Page Banner

United States Department of Agriculture

Agricultural Research Service

Research Project: ENHANCED SYSTEM MODELS AND DECISION SUPPORT TOOLS TO OPTIMIZE WATER LIMITED AGRICULTURE

Location: Agricultural Systems Research Unit

Title: Drought and cropping intensity impact on soil organic carbon and total N across a cantena sequence

Authors
item SHERROD, LUCRETIA
item AHUJA, LAJPAT
item Hansen, Neil -
item Peterson, Gary -
item Westfall, Dwayne -

Submitted to: ASA-CSSA-SSSA Annual Meeting Abstracts
Publication Type: Abstract Only
Publication Acceptance Date: September 27, 2010
Publication Date: November 2, 2010
Citation: Sherrod, L.A., Ahuja, L.R., Hansen, N., Peterson, G.A., Westfall, D. 2010. Drought and cropping intensity impact on soil organic carbon and total N across a cantena sequence. ASA-CSSA-SSSA Annual Meeting Abstracts. Paper No. 61344.

Interpretive Summary: The Central Great Plains in recent years has gone through a serious drought which can have a direct impact on soil organic matter. Cropping intensity or frequency of fallow has a direct impact on soil organic matter levels because the crop residues returned to the soil decompose into soil organic matter. This study compares the current levels of soil organic C and total N in intensified cropping systems and grass systems to a depth of 20 cm to what has been found in the traditional wheat-fallow (WF) system in dryland production across a range of ET at 3 locations in Eastern Colorado and 3 landscape positions within the locations. Cropping systems include wheat-corn-fallow (WCF), continuous cropping without summer fallow (OPP) that includes wheat, corn, and millet crops, and a conservation reserve program (CRP) of native grass mixture of warm and cool season species (G). These 3 no-till systems that have been in place for 21 years were compared to no-till WF that was ended 9 years previous. Comparisons to WF assume that we would continue to maintain similar yields obtained over the first 12 years of the study and that no significant erosion occurred. Although these systems have been through a 7 year drought period, cropping intensity provided increases in SOC in most of the site and slope positions relative to WF. Cropping intensification showed similar to markedly higher SOC levels in 70% of the site by slope by cropping system comparisons. Cropping intensification showed similar to markedly higher total N levels in 92% of the site by slope by cropping system comparisons. The toeslope soils showed the most dramatic differences in SOC and total N levels from the WF levels found in 1997. Total N showed more sensitivity to the effects of cropping intensity than did SOC.

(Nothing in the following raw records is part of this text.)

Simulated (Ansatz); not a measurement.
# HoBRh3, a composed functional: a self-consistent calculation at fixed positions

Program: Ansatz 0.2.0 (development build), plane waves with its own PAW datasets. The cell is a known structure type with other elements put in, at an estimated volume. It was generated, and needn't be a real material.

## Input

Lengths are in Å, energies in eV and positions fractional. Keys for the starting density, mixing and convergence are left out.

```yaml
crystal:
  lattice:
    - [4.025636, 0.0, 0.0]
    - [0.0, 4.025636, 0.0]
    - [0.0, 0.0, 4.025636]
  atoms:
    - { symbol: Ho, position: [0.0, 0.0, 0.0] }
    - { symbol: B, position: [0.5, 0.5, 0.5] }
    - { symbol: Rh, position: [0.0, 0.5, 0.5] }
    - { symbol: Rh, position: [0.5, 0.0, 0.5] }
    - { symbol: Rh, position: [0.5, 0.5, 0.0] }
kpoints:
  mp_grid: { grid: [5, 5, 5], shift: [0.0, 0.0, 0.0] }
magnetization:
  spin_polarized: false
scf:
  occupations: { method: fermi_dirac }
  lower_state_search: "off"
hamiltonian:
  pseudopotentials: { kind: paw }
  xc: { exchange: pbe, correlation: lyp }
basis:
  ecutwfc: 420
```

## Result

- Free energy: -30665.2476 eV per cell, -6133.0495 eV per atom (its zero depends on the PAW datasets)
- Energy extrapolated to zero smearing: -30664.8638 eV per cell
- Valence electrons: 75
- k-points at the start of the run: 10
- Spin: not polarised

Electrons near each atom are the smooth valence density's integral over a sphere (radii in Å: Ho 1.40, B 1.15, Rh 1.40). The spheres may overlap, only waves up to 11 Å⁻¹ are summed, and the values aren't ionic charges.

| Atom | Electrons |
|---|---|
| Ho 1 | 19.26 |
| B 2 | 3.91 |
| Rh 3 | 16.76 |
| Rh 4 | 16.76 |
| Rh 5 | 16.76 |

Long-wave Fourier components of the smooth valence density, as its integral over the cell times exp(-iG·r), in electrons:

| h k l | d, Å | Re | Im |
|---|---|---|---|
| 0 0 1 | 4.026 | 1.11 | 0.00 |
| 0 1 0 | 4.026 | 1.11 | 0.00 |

Technical Abstract: Drought has negatively impacted dryland yields in the Central Great Plains in recent years, which has a direct impact on SOC levels. This study examines intensified cropping systems and their ability to maintain soil organic C (SOC) and total N in the 0-20 cm above what has been found in wheat-fallow systems across a gradient of climates (potential ET locations in Eastern Colorado) and across summit, side and toeslope landscape positions. Cropping systems include wheat-corn-fallow (WCF), continuous cropping without summer fallow (OPP) that includes wheat, corn, and millet crops, and a CRP grass mixture (G). These three no-till systems that have been in place for 21 years were compared to a no-till wheat-fallow (WF) system that was ended 9 years previous. Comparisons to WF assume that we would continue to maintain similar yields obtained over the first 12 years of above average precipitation and that no significant erosion occurred. If our yield assumptions of uniformity are incorrect then the SOC and TN results would be even more dramatic in favor of more intensive cropping systems. Although these systems have been through a 7 year drought period, cropping intensity provided increases in SOC in most of the site and slope positions relative to WF. The highest SOC levels were found in G in 7 out of the 9 soils. The trend was similar for Total N. These results show that reducing fallow frequency by increasing cropping intensity, SOC and TN levels can increase but not to the level achieved with the perennial grasses.